I usually try to keep my temper in check. And I usually do not explode just because I am extremely pissed at someone. They first have to push me...twice, thrice, or even more...before I finally cannot stand it and am forced to confront them straight in the face that I detest their behavior.
Right now, I have a few people whom I would dearly love to get my hands on. If possible, I would want to give them a piece of my mind while they are buried neck-down in hot sand. I shall delightfully watch and listen to their agonized screams while sipping iced-tea and watch with satisfaction as fire ants feast on their pathetic faces. Okay, maybe that's mean. But then again, since I can't really do that in real life, seeing them suffer slow, painful deaths will be left in the anals of my imagination.
My Managing Editor, Vic, is frankly (excuse my course language) a pain in the ass. He knows how important he is in the functioning of the school paper, but he is being a liability more than an asset. He wasn't as bad in the first semester. I sometimes wonder if he does this on purpose just to annoy the heck out of me and some of the senior eds, or this is just how he really is: a bona fide slacker who cares about nothing else but his boyfriend. And yes, that's boyfriend. I didn't spell it wrong.
Really, he knows how important his job is and yet he acts irresponsibly. The least he could do is be professional about it. He joined the paper out of his own free will. wasn't coerced into joining the school paper. And most certainly he isn't the only one wishing to quit just to get rid of all the pressure, scrutiny and busy schedule associated with being part of the school paper. I would love nothing more than to quit, but my sense of responsibility and accountability prevents me from giving up my post.
But apparently that does not exist in Vic's case.
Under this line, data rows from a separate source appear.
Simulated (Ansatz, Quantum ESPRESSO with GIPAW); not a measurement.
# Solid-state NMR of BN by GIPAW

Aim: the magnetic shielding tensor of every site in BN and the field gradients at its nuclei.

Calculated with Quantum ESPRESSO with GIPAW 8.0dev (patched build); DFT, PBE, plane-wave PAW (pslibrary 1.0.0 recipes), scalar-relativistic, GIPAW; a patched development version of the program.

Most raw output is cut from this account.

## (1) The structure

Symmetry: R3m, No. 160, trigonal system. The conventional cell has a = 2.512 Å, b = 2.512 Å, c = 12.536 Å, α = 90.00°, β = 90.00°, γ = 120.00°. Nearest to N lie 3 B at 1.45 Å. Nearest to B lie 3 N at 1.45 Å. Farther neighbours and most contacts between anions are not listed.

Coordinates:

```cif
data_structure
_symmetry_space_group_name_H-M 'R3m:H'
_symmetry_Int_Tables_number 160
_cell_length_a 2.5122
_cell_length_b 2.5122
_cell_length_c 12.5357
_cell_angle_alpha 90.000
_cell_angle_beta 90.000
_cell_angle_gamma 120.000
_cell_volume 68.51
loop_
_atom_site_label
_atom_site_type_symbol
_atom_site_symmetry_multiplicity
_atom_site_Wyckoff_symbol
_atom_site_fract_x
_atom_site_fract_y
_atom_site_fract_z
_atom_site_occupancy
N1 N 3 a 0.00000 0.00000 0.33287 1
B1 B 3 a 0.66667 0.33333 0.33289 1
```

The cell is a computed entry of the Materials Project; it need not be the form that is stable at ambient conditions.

And if that is his normal behavior (to find excuses to avoid his duties, simply disappear when needed and avoid replying to important text messages on purpose) then he should not have entered the school paper to begin with. He should have just quit early on to save us all the trouble instead of setting a ruckus in the middle of the school year by threatening to quit (which is devastating news when there is no other person qualified to replace him just like that).
If I could replace him, I would. Really. Fact of the matter is, no one else is trained for his position. He was the only one trained by the previous Managing Editor in all the functions of that said position. All of us expected him to perform all the tasks delegated to and expected of him. He was capable. And he seemed responsible enough. How sorely wrong we were.
It's frustrating to work with him. So frustrating at times that I want to just tear my hair out of exasperation and cry. But since these actions aren't productive or going to help me anyway, I try to be more rational during these times. I just pop chocolates and think of happy thoughts (like skewering him with a large fork).
There are times when I envy Roh having Jinx as her Managing Editor. You can count on Jinx. She probably had superhuman abilities to have been able to accomplish all the workload Roh piled on her. I don't even assign Vic the same amount of work and yet his performance is dismally slow or unsatisfactory. These days, I need to prod him a couple of times or get extremely pissed off before he does his duties. So stressful.
And what's even worse is he gives off all these excuses or leaves his work unfinished simply to meet up with his boyfriend. I mean, honestly, can't their rendezvous wait until his responsibilities in the school paper are through? That is so damn unprofessional and unfair on the rest of the staff, as he is relied upon to work on action plans so we can have the MONEY for our activities. I'm not even asking him much. I simply want him to be more responsible.
Just this Monday, I stayed up until 1 in the morning waiting for his call because we were supposed to plan for the Christmas party and Christmas outreach. I told him that regardless of what time he came home, he should call me because this was important, as we had limited time to prepare for these. He said he would call at 11 PM, since he'd be home by then (how strange though that he comes home that late as it is a school night and he has classes at 8 AM the next day). But 11 came and gone but he never called. He never even notified me that he'd never call. Never even apologized. Nothing. I could have spent all those hours getting much needed sleep. That was so inconsiderate of him.
And just yesterday, I told him we'd meet at the publication office to discuss on the activities. He came, but he told me he was very sleepy and he had not gone home (geez, I wonder what nocturnal activity he did...). We discussed for an hour, but there were still some areas left to clarify or finalize. He did an action plan. After which, I decided to update our bulletin board. He asked if he could go home since he was sleepy. I told him that it was not my problem since it was his undoing (come on, that's no excuse...and besides, he should accept the consequences of having sex all night), and instructed him to finish all his assignments (which included the long overdue inventory, the project proposal for the Christmas outreach, action plans, venue for the Christmas party...all of which he could have done so a long time ago.)
When I came back, my friend, who had been loitering in the office, told me he had left. Without telling me. On purpose.
Now that got me steamed. Not so much because he had completely bailed on his assignments, but he did not even have the decency to tell me he was leaving. Would it hurt just to inform his superior that he was leaving? I wouldn't really stop him from doing so anyway. I found his behavior infuriating and completely rude.
And right now, he won't even respond to simple text messages asking whether he has actually booked the venue for our Christmas party or not. I am only waiting for a yes or no answer so we can arrange or finalize the venue as we are short on time as it is...But I bet if I were Deo (his BF), he'd reply in a hear beat.
Gugmang giatay. Peste talaga.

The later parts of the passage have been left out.